The Alouette III appears incredibly fragile, however it has proved itself on numerous occasions. The contrast between this mechanical insect and the imposing mountain is stunning. The pleasure of floating above the world, crossing slopes, ridges, cols and glaciers in the blink of an eye.
Sikorsky 58 wreck on Mont Blanc
Helicopters have revolutionized the technique of mountain rescue. It makes most operations extremely rapid and effective.
Winter 1956 saw the first dramatic attempt at helicopter rescue in France. It was Christmas. Two climbers, Vincendon and Henry were trapped at 4000 meters on the Grand Plateau on Mont Blanc. Suffering from snow blindness with extreme frost bite they were probably beyond help. After a number of failed attempts the Army sent a Sikorsky helicopter. The pilots had never attempted to land on snow at altitude. Equipped with a piston engine the aircraft slowly lost power as it climbed. The rescue mission was a last desperate roll of the dice for a team at the end of its tether. The pilots, blinded by snow thrown up by the down draft, crash landed. The rescuers now themselves had to be rescued. After a terrible climb to the Vallot refuge they were picked-up by an Alouette II. The stricken Sikorsky became Vincendon and Henry’s tomb. There bodies were only recovered in February 1957.
In the wake of failed mission mountain rescue was put on a more professional footing in France with bases established the following year at le Versoud near Grenoble and at Chamonix. Equipped with the Alouette II, a versatile machine powered by jet turbine that enables pilots to conquer the problems encountered in the high mountains but not without difficulty. Air currents created between cold north faces and warm sunny slopes make landing delicate, acrobatic. Flat landing spots are rare. Many times pilots have managed to touch down a single skid on an outcrop, rotors meters away from rock faces, in order to snatch a injured climber from the jaws of death. That constant battle with gravity and the elements has not been without victims.
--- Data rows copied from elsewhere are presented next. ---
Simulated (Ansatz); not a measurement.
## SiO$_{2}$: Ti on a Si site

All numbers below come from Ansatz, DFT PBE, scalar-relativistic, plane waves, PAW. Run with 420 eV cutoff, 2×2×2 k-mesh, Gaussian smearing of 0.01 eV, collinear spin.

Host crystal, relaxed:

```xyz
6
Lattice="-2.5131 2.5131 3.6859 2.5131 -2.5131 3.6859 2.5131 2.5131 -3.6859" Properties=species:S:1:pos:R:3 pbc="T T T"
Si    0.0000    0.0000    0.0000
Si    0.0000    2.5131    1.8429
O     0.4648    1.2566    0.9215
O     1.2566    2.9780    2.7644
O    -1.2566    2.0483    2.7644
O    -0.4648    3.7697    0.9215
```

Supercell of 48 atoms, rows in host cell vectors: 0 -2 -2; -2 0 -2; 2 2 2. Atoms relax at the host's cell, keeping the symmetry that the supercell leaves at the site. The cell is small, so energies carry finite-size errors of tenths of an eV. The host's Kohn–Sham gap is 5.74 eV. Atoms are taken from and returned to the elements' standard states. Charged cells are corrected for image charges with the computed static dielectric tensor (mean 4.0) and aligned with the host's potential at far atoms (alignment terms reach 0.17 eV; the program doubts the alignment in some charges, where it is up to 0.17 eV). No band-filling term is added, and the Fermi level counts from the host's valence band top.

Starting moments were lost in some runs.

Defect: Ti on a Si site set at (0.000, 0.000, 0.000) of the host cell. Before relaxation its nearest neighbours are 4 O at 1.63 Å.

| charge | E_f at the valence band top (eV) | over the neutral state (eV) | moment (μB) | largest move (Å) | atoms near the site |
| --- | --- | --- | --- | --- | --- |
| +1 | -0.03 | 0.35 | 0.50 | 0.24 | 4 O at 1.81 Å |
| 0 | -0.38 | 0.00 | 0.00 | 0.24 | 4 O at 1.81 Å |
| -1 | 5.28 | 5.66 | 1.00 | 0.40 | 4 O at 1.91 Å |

On the 2nd of August 1957 the Alouette II of the Gendarmerie was on a rescue mission over Mont Blanc. It was 15h50. After evacuating an injured climber the pilot, Lt Collard, went back for his team of three. The copter lifted off with a full load at 2523 meters altitude. Following a loss of power the tail hit a rock, the aircraft spun out of control and exploded. Four bodies were pulled from the wreckage. They had paid with their own lives to rescue a man. Was it worth it? It is for everyone to find their own answer according to their heart. That accident showed the weakness of the underpowered and small Alouette II.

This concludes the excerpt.